# Abstract for the talk on 27.10.2022 (16:00 h)

**Networks Seminar**

*Peter Stadler*(IZBI, Universität Leipzig)

**Stoichiometric Reaction Network: Representability and Autocatalysis**

Reaction networks (RN) comprise a set \(X\) of species and a set \(R\) of reactions \(Y\to Y'\), each converting a multiset of educts into a a multiset of products. RNs are equivalent to directed hypergraphs. However, not all RNs necessarily admit a chemical interpretation. Instead, they might contradict fundamental principles of physics such as the conservation of energy and mass or the reversibility of chemical reactions. Chemically plausible RNs allow neither a perpetuum mobile, i.e., a “futile cycle” of reactions with non-vanishing energy production, nor the creation or annihilation of mass. Such RNs are said to be thermodynamically sound and conservative. For finite RNs, both conditions can be expressed equivalently as properties of the stoichiometric matrix. These conditions are also sufficient for the existence of a realization in terms of sum formulas, obeying conservation of “atoms”. In particular, these realizations can be chosen such that any two species have distinct sum formulas, unless the RN implies that they are “obligatory isomers”, in which case they always have the same sum formula. In terms of structural formulas, every compound is a labeled multigraph, in essence a Lewis formula, and reactions comprise only a rearrangement of bonds such that the total bond order is preserved. In particular, for every conservative RN, there exists a Lewis realization, in which any two compounds are realized by pairwisely distinct multigraphs.

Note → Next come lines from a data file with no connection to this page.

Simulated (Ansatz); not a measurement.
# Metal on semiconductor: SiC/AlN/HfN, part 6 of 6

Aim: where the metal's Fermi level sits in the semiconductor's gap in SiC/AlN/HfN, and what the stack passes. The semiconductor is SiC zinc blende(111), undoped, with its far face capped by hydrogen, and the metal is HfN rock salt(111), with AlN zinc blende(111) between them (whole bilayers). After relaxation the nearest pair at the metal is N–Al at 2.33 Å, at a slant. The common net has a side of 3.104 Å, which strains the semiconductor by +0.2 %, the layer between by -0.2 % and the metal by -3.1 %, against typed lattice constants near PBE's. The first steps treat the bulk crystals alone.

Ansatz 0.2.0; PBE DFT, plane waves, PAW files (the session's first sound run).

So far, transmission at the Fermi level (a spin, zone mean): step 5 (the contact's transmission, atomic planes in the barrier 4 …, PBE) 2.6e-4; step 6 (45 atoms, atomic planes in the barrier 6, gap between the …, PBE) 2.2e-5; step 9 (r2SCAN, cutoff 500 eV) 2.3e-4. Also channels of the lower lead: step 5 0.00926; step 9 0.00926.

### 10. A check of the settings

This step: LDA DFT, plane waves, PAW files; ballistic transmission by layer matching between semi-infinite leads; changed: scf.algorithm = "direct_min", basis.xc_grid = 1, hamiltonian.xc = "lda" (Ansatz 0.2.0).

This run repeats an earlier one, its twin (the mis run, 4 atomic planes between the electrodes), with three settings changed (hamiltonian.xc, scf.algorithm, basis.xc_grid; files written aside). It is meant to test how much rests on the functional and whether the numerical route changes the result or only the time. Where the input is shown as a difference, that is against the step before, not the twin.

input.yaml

Autocatalysis is a deceptively simple concept, referring to the situation that a chemical species \(X\) catalyzes its own formation. Given a RN it is not at all straightforward to identify species that are autocatalytic in the sense that there is a sub-network that takes \(X\) as input and produces more than one copy of \(X\) as output. The difficulty arises from the need to distinguish autocatalysis e.g. from the superposition of a cycle that consumes and produces equal amounts of \(X\) and a pathway that produces \(X\). A number of competing notions, such as exclusive autocatalysis and autocatalytic cycles, have been introduced and studied to some extent. However, many questions remain open for future research.